Hi,
I believe that as of 0.11, pyOpenSSL has started supporting the
verification of signatures. I am working on a project which was
started by someone else using M2Crypto. M2Crypto is really painful to
include on platforms such as Heroku as it requires the use of SWIG.
Consequently I am trying to remove the dependency on M2Crypto and
replace with pyOpenSSL which is easy to install via Pip, and doesn't
require custom buildpacks and more which SWIG-related things do.

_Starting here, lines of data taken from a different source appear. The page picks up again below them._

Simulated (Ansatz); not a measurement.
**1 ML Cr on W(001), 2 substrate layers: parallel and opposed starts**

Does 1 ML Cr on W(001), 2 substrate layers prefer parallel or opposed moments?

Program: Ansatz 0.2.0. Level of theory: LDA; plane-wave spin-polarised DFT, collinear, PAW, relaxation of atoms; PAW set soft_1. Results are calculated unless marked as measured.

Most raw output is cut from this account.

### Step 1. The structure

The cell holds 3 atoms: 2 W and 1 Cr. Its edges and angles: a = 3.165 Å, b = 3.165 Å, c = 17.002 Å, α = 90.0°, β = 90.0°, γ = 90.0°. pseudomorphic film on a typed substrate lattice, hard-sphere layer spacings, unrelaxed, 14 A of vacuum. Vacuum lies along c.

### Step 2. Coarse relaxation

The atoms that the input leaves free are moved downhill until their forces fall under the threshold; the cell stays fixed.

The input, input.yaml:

The link to the original code is
[here](https://github.com/pyroven/django-pyroven) and requires a
reasonably significant refactoring, as it falls a long way from 12
Factor App ideals. However, I wanted to know whether I was on the
right track for replacing the M2Crypto functions, which at present
consist:
key = cert.get_pubkey() # Cert is an M2Crypto X509 object
key = key.get_rsa()
ret = key.verify(hashed, self.sig)
if ret != 1:
# Cert invalid ... etc.
I tried to replace this with:
crypto.verify(cert, self.sig, hashed, 'sha1') # cert X509 object from
crypto.load_certificate()
Which I had assumed was roughly equivalent to the above, but I wonder
whether I got the wrong end of the stick having read through the
source as to what crypto.verify was actually doing.
At the present time I end up with the Exception:
[('rsa routines', 'RSA_verify', 'bad signature')]
Which is difficult to tell whether the code is right and the
hash/verification is correctly failing, or whether I'm actually doing
something which is fundamentally incorrect.